There were significant violence group differences in prevalence of institutionalization at every age during emerging adulthood. As predicted, persisters (74.3 percent) and late-onset offenders (87.5 percent) reported the highest overall prevalence rates for institutionalization during emerging adulthood, compared to the desister (63.4 percent), one-timer (51.1 percent), and nonviolent (21.3 percent) groups (for greater details, see also Supporting Material S.4). There were also significant differences among groups for marijuana use at all ages. The overall mean frequency of use from ages 18 to 24 was higher for the late-onsetters (92.3), one-timers (89.0), and persisters (82.5) than the desisters (66.2) and especially the nonviolent group (37.3). Prevalence of hard drug use during ages 18 to 24 did not differ significantly across groups for four of the seven years. Nevertheless, overall prevalence between ages 18 and 24 differed significantly with all violence groups (range from 26.8 percent to 37.8 percent) reporting higher prevalence than the nonviolent group (19.2 percent; see S.4 also for details on drug use differences across the five groups).

To assess whether institutionalization and drug use accounted for reductions in drinking for persisters and late-onset offenders, we repeated the piecewise growth curve analysis (age 24/25 as intercept) that additionally included institutionalization, marijuana use, and drug use between ages 18 and 24 as time-varying covariates of annual drinking variables. (Note that correlations among these three covariates were low; for example, marijuana use and any other drug use were moderately correlated, ranging from .20 to .36 across age.) This analysis was conducted only for the oldest cohort (see Analyses section) and the model fit was acceptable (χ2 = 668.04, df = 372, RMSEA = .04, CFI = .90). Results showed that being institutionalized was consistently related to lower alcohol use from ages 20 through 24/25. In contrast, marijuana use was consistently associated with greater alcohol use from ages 18 through 24/25. Hard drug use was unrelated to alcohol use at any age (see Supporting Materials S.5 and S.6).
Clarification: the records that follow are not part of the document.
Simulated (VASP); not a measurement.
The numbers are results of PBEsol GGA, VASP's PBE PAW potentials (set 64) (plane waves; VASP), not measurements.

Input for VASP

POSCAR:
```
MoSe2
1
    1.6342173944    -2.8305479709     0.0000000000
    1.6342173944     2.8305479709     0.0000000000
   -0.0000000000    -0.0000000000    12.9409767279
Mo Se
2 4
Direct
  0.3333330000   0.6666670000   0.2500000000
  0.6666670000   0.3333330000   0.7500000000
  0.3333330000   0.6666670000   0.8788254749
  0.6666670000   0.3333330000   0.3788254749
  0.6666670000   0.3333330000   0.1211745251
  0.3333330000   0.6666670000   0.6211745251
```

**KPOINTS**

After taking these time-varying covariates into account, for the most part, the violence group differences in growth parameters during emerging adulthood did not change. The nonviolent group still showed a statistically higher rate of growth in alcohol use between ages 18 and 21 and between ages 21 and 24/25, compared to the persisters, although drinking levels between the two groups did not differ at ages 24/25 (see Supporting Material S.6). Furthermore, the one-timers no longer experienced a significantly greater rate of growth than the persisters between ages 18 and 21. The desisters, compared to the persisters and late-onsetters, reported significantly higher levels of alcohol use at age 24/25. As a result of adding these time-varying covariates to the model, as well as analyzing a subset sample for this analysis (i.e., only the oldest cohort), there were also a few changes in group differences during adolescence. However, given that the main purpose of this analysis was to examined whether time not at risk (i.e., institutionalization) and drug use during emerging adulthood influenced the group differences in drinking during emerging adulthood, these findings are not discussed (for greater details see S.6).

DISCUSSION

This study examined the developmental associations between alcohol use and persistence and desistance of serious violent offending, and whether the associations differed for African American and Caucasian young men. As with previous studies, we found higher rates of violent offending in both adolescence and emerging adulthood among African Americans compared to Caucasians (Elliott, 1994; Mooradian, 2003; Pope, Lovell, and Hsia, 2002) and higher levels of alcohol use for Caucasians than African Americans (Lee et al., 2010). There were no significant race-by-violence-group interactions, however, suggesting that the association between alcohol use and violent offending is invariant by race. We had expected to find a stronger association between alcohol use and violent offending for Caucasians than African Americans. The fact that we had a small number of Caucasians who committed serious violent offenses, especially during emerging adulthood, might have affected our chances of finding significant interaction effects. Alternatively, it may mean that even though there are race differences in drinking and violence levels, the nature of the association between drinking and violence is consistent across race at least during adolescence and emerging adulthood.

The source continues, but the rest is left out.